A and B both tell the truth with probability 3/4 and lie with probability 1/4. A watches a cricket match and talks to B about the outcome (a cricket match can have 3 outcomes namely: win, lose & draw). B, in turn, tells C, "A told me that India won". What probability should C assign to India's win?
I applied Baye's formula as:
W = Event that India won according to C
X = Event that A told B that India didn't win
Y = Event that B lied to C
So,
X' = Event that A didn't tell B that India didn't win = Event that A told B that India won
Y' = Event that B didn't lie to C = Event that B told the truth to C
For C :
P(W) = P(Y'|X').P(X') + P(Y|X).P(X)
= 3/4 . P(X') + 1/4 . P(X) [B's telling lie(or truth) to C is independent of A's telling lie(or truth) to B] ....... (1)Now Let :
I = Event that India actually won (Probability is 1/3)

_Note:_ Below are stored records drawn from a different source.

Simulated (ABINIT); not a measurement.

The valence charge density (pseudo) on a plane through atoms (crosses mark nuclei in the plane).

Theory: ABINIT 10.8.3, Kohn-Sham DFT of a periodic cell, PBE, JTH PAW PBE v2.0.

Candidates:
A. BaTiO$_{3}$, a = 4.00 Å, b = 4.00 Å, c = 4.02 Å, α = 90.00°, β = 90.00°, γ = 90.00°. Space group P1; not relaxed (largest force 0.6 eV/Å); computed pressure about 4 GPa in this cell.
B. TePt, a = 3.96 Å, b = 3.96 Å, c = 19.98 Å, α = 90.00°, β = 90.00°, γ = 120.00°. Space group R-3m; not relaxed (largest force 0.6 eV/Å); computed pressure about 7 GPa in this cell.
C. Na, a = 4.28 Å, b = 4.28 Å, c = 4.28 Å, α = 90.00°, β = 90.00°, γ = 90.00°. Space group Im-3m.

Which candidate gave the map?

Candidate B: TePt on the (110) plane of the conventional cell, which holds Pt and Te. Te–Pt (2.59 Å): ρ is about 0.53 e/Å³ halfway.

A = Event that A tells the truth
P(X') = P(A|I).P(I) + P(A'|I').P(I')
= 3/4 . 1/3 + 1/4 . 2/3 [A's telling lie(or truth) is independent of India's win(or lose)] = 5/12 .......... (2)And
P(X) = P(A'|I).P(I) + P(A|I').P(I')
= 1/4 . 1/3 + 3/4 . 2/3 = 7/12 ..........(3)So, From Equation 1 we get :
P(W) = 3/4 . 5/12 + 1/4 . 7/12
= 11/24
But the answer is 10/16.
There are eight cases (for simplicity, the wording is ungrammatical):
(1) Won, A truth, B truth.
(2) Won, A truth, B lie.
(3) Won, A lie, B truth.
(4) Won, A lie, B lie.
(5) Lost, A truth, B truth.
(6) Lost, A truth, B lie.
(7) Lost, A lie, B truth.
(8) Lost, A lie, B lie.
Now, you can easily check that B's statement that “A said India won” is compatible only with (1), (4), (6), and (7). The cumulative probability of these events (assuming that the probability of winning is $1/2$) is $$\left(\frac{1}{2}\times\frac{3}{4}\times\frac{3}{4}\right)+\left(\frac{1}{2}\times\frac{1}{4}\times\frac{1}{4}\right)+\left(\frac{1}{2}\times\frac{3}{4}\times\frac{1}{4}\right)+\left(\frac{1}{2}\times\frac{1}{4}\times\frac{3}{4}\right)=\frac{1}{2}.$$ Out of these cases, the cumulative probability of those involving winning is $$\left(\frac{1}{2}\times\frac{3}{4}\times\frac{3}{4}\right)+\left(\frac{1}{2}\times\frac{1}{4}\times\frac{1}{4}\right)=\frac{5}{16}.$$ Hence, the conditional probability you are looking for is $$\frac{5/16}{1/2}=\frac{10}{16}.$$
Note: if you insist that the probability of winning is $1/3$ and that of lost/draw is $2/3$, then the answer must be $5/11$ (by analogous computations).